Monday, January 19, 2009

On grief and works in progress.

I was reading one of the blogs on my roll, and I discovered someone else dealing with grief. And as I read the comments, and came back again to mine, I was again struck by the goodness of you people. You who read these blogs and leave kind comments. You who share in our totally unknown pain. It means more than you could possibly know.

Until the funeral, I had never seen my father cry. My aunt - who no one has seen or spoken to in 10 years - came and held my hand. People I had never met hugged me and shared their stories. I have always held things in, tried to deal with them on my own. During all this I found that sharing - even with these strangers - definitely made it easier, and speaking about it made it more real.

I can't thank you enough for reading, for commenting, for reaching out and sharing in something totally unrelated to you. It has helped me immensely to be able to speak to this, and hear kind words in return. So thank you - thank you - thank you.
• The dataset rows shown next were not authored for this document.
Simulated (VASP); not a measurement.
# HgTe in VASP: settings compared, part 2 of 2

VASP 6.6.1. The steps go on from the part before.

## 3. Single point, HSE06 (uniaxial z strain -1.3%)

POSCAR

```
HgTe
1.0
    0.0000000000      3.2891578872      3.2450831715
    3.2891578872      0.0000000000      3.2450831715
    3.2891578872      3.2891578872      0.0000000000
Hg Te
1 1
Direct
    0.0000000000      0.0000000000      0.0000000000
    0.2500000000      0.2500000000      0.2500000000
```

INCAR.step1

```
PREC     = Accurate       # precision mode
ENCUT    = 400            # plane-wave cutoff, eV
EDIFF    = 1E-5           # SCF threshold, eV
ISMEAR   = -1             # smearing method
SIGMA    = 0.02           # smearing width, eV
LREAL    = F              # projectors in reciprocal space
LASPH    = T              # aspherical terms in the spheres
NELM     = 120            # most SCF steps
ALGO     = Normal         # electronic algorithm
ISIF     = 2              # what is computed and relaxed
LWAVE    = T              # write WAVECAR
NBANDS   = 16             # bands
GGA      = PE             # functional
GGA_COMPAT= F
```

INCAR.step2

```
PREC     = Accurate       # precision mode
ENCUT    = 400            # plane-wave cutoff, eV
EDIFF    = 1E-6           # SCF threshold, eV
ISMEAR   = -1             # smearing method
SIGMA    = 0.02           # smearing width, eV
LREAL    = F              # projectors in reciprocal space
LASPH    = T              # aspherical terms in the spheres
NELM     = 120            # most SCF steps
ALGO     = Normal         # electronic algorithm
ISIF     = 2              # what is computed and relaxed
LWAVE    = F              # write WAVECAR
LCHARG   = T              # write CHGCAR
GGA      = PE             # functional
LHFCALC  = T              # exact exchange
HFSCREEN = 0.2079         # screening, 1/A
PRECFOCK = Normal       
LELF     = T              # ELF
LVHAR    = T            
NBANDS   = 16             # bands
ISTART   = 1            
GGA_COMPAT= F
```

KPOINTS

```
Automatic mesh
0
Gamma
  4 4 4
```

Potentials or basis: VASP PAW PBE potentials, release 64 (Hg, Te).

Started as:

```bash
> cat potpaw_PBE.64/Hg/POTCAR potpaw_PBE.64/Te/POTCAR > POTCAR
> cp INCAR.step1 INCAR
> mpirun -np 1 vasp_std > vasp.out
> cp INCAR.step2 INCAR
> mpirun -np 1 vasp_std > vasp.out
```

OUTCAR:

However. As painful it may be, it is unwise to get lost in our grief. Mine has led to productivity. Over the past two weeks I have been knitting - both by Nana's bedside and to and from the funeral. Consequently, I have something to show you. A couple of somethings to show you, actually.

Shawl Collar Pullover - AVittadini - Vogue Knitting Winter 2004/05

I'm on the collar right now - and it is taking a REALLY long time. *sigh* So I started something quicker.

The Duchess Raglan
Debbie Bliss Chunky Cashmerino - Yummmmm. Can you just feel the yumminess? This took me all of two days. I'm on the sleeves now.

I have also been "enhancing". Now that my year of "No yarn purchases" is over, I thought I'd start out the new year right.

Debbie Bliss Cashmerino Chunky - currently being used for the Duchess Raglan.
Rowan Cashcotton 4-ply. This will be used for the Apres-Surf Hoodie. All on mad sale at Webs. I am happy to report that my yarn-a-holic nature is back in full swing.

As you can see, I am moving forward. I will always think of Nana when I knit, and I will do my best to carry on the legacy. Given that I seem to have inherited the most atrocious patterns, I expect to rally quite magnificently.

Friday, January 16, 2009

Tuesday, January 6, 2009


Charlotte R. Alger
Aka Charlie.
Better known to me as Nana.

How do you even begin to sum up the impact someone has had on your life? All the things you remember? The sound of her voice when she'd call up and say "Lori, dear, how are you?". Her laugh when she found something funny. She sat down and taught you to knit at the age of 6. She kept the dirty jokes in the Bible and snickered in church as she told them to God when she prayed. She made the best fudge this side of the Mississippi and lemonade to boot (it had about a cup of sugar in it). She called herself a self-centered egotistical bastard and sang "I love myself, I think I'm grand, I go to the movies just to hold my hand". She called "fish" "feesh" and the freezer was an icebox, and a rubberband is a gumband. She survived my Grandpa Bill's death when my dad was 13 - she became an alcoholic and then sobered up - she was going on 30 some-odd years of being sober. For years she'd buy herself a gift and then wrap it and put it under the tree - when she opened it she'd say "Oh Bill! It's just what I wanted!". She called pastel pink "titty pink" and made (and wore) horrific puffy paint and ribbon sweatshirts. She taught me dedication, value, and the idea that you patronize the people who patronize you. She taught me that you never wait for a man to buy you jewelry. I'm pretty sure she also taught me to swear.

I could go on. I could go on for hours. I could probably max out this blogger. But I won't.

Suffice it to say that my grandmother was an extraordinary woman who had a huge impact on my life. And I'm going to miss her something fierce.